I'm totally new to Math Induction. I have a question on using Math Induction proof with union and intersections.
Here's the initial problem: Prove that, for if C, D1, D2, …, Dn are n + 1 sets, that
$$C\bigcap(\bigcup_{i=1}^nD_i)=\bigcup_{i=1}^n(C \bigcap D_i)$$
Basis step.
Prove P(1).
$$P(1):C \bigcap D_i = C \bigcap D_i$$
Induction step
Write out P(k) by replacing “n” with “k” in the original equation.
$$P(k): C\bigcap(\bigcup_{i=1}^kD_i)=\bigcup_{i=1}^k(C \bigcap D_i)$$
Proof
Using the assumption that P(k) is true, add k+1 on the left-hand side and replace “k” with “k+1” to the right-hand side.
$$P(k+1): C\bigcap(\bigcup_{i=1}^{k+1}D_i)=C \bigcap((\bigcup_{i=1}^kD_i)\bigcup D_{k+1})$$
RHS (associative properties - change the grouping )
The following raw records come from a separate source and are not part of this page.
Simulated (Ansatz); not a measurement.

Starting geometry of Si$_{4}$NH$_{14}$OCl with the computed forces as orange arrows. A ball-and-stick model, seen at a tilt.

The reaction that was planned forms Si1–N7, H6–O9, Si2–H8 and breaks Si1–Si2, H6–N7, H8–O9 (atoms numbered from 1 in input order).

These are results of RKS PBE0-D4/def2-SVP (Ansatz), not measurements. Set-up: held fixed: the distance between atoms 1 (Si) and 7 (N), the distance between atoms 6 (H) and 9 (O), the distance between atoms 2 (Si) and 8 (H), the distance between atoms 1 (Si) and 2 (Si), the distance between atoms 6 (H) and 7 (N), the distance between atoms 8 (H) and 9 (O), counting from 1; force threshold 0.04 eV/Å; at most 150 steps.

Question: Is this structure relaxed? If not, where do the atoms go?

$$=C \bigcap(\bigcup_{i=1}^kD_i)\bigcup D_{k+1})$$
Question: are we just replacing the k with k+1? if so why? or am I totally off?
RHS of P(k+1)
$$=C \bigcap(\bigcup_{i=1}^{k+1}D_i)$$
We want to prove that: $$ C \cap \left( \bigcup_{i=1}^{n} D_i \right) = \bigcup_{i=1}^{n} (C \cap D_i) $$
The first step is to prove that it holds for some value of $n$. It is obvious that the equality is verified for $n=1$, so we can proceed. We assume that the equality holds for some $n$, and we prove that this implies that the equation holds for $n+1$. Pay attention to this step: we are proving that, if the equality holds for $n$, then it also holds for $n+1$. Since we know that $n=1$ is true, this will lead us to conclude that $n=2$ holds. But then, $n=3$ holds, and so on. This is how proof by induction works. So we suppose that the equality is verified for some $n$, and we want to prove that this implies: $$ C \cap \left( \bigcup_{i=1}^{n+1} D_i \right) = \bigcup_{i=1}^{n+1} (C \cap D_i) $$ Note that the LHS can be rewritten as: $$ C \cap \left(\left( \bigcup_{i=1}^{n} D_i \right)\cup D_{n+1}\right) $$ By the distributive law, $A \cap (B \cup C) = (A \cap B) \cup (A \cap C)$. Thus, we obtain: $$ C \cap \left(\left( \bigcup_{i=1}^{n} D_i \right) \cup D_{n+1}\right) = \left(C \cap \left( \bigcup_{i=1}^{n} D_i \right)\right) \cup (C \cap D_{n+1}) $$ But, using the inductive assumption, this is the same as: $$ \left( \bigcup_{i=1}^{n} (C \cap D_i) \right) \, \cup \, (C \cap D_{n+1}) $$ which is equal to $$ \bigcup_{i=1}^{n+1} (C \cap D_i) $$ as we wanted to prove. Thus, the proof by induction is complete.